Nothing captures a moment or feeling like artistic expression. It’s a tool that’s been used throughout human history to represent the way the world is perceived through the artist’s eyes. A facet of humanity that has evolved through different media which abducts our imagination and breaths a new sense of understanding into a different world. Although some may argue that games aren’t an artistic medium, I would clearly beg to differ with the promise of artistic representation that El Shaddai: Ascension of the Metatron has instilled. And, on the surface, El Shaddai is a visual orgasm which, at times, will leave you astonished. But what it visually inspires in evocative landscapes it lacks in just about everything else.
Inspired by the Deuterocanonical Book of Enoch, El Shaddai follows the story of Enoch – a priest – seeking to capture seven fallen angels – or Grigori – to prevent a great flood from destroying mankind. In his quest to capture these angels, he is helped by Lucifel (who, I’m sure, you have an idea of who he is) and the four archangels Gabriel, Uriel, Michael, and Raphael. Provided with a set of shiny white armor, denim jeans, and flip-flops, Enoch travels through radiant celestial environments to accomplish his mission for the salvation of humanity.
While the story sounds exquisitely unique, and it is, it doesn’t offer much substance around what you’re plainly presented with. The plot is intricate in the sense of where it stems, and carries a dramatic tale which left me intrigued; but how it was told, from a gameplay perspective, was a bit lackluster. Enoch, as mentioned before, takes charge of capturing seven fallen angels and saving the world from an egregious flood destined to eradicate all life. While the idea of the story is abundant in imaginative construct, the game itself feels like it’s missing something, although you clearly know what’s happening. The lack of character development makes the story, and the game, feel excruciatingly dull. This is because character development is omitted, in the traditional sense. Once a character is introduced, they are completely forgotten about moments later due to the lack of character growth. This also holds true for the game’s protagonist, Enoch.

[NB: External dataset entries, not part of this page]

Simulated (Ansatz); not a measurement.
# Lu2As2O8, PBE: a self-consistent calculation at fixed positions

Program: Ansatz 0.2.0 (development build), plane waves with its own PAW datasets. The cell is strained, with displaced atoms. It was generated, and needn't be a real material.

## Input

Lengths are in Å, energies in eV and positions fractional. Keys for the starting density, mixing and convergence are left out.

Enoch is a lot like Link from The Legend of Zelda. Yes, they’re both blond, they’re both handy with a weapon, and have the responsibility of saving their worlds; but I didn’t mean it in that way. See, like Link, Enoch is a mute. Okay, maybe he does spew out a single line of dialogue in the entire game, but it’s not enough to where you know the character. For someone who has a lot to say with his quill, Enoch is not quite the conversationalist. He’ll constantly utter the words “No problem. Everything’s fine,” as he falls in battle and returns with a vengeance after you’ve abused your controller; but, other than that, you don’t hear much from him. Instead, the bland atmosphere of dialogue is congested with the voice of Lucifel, who is constantly providing God with updates on Enoch’s progress via his cell phone.
Interestingly enough, however, I didn’t find myself caring to attach myself to Enoch’s character. I preferred his silence, after a while, only because I didn’t find the need to involve myself with his character. Rather, in the colloquially bland emptiness of the worlds that Enoch visits, I occupied my mind with questions: Why doesn’t God just snap his fingers and get this done? Why is Enoch fighting? Who taught him Kung-Fu? Why does Lucifel get away with talking to God the way he does? Why are the archangels geese?
What El Shaddai lacks in the fleshing of its characters, it makes up for artistically. From the very beginning your eyes will firmly hold its gaze on the beautiful backdrops that imbues the screen. Bewitching domains that I have come to appreciate from both an artistic and gameplay perspective. The game takes place in an incredible-looking world that is refreshing to stare at, and even easier to lose yourself in. The abstractly-furnished scenery defies conventional explanation, showcasing a plethora of artistic ingenuity. It adds a lot to the dense worlds that Enoch visits, as the absence of life is abundant through the entire game, as even the music isn’t a strong feat.
The soundtrack for the game isn’t what I was expecting with the production value of the visuals – and I don’t mean that in a good way. After two hours, I muted the game’s music, popped in my headphones until some dialogue took place, and rocked out to the sounds of Tool and Sevendust. I wasn’t missing much with the omission of the game’s sounds, as it really didn’t add any essence to the experience, per se. I found myself sighing in relief when I would hear a cellphone ring and heard Lucifel’s voice crowding the still air, or when one of the fallen angels would spontaneously appear to challenge my evolving skills in mastering the simplistic, yet challenging, controls in an attempt to belittle Enoch with slander.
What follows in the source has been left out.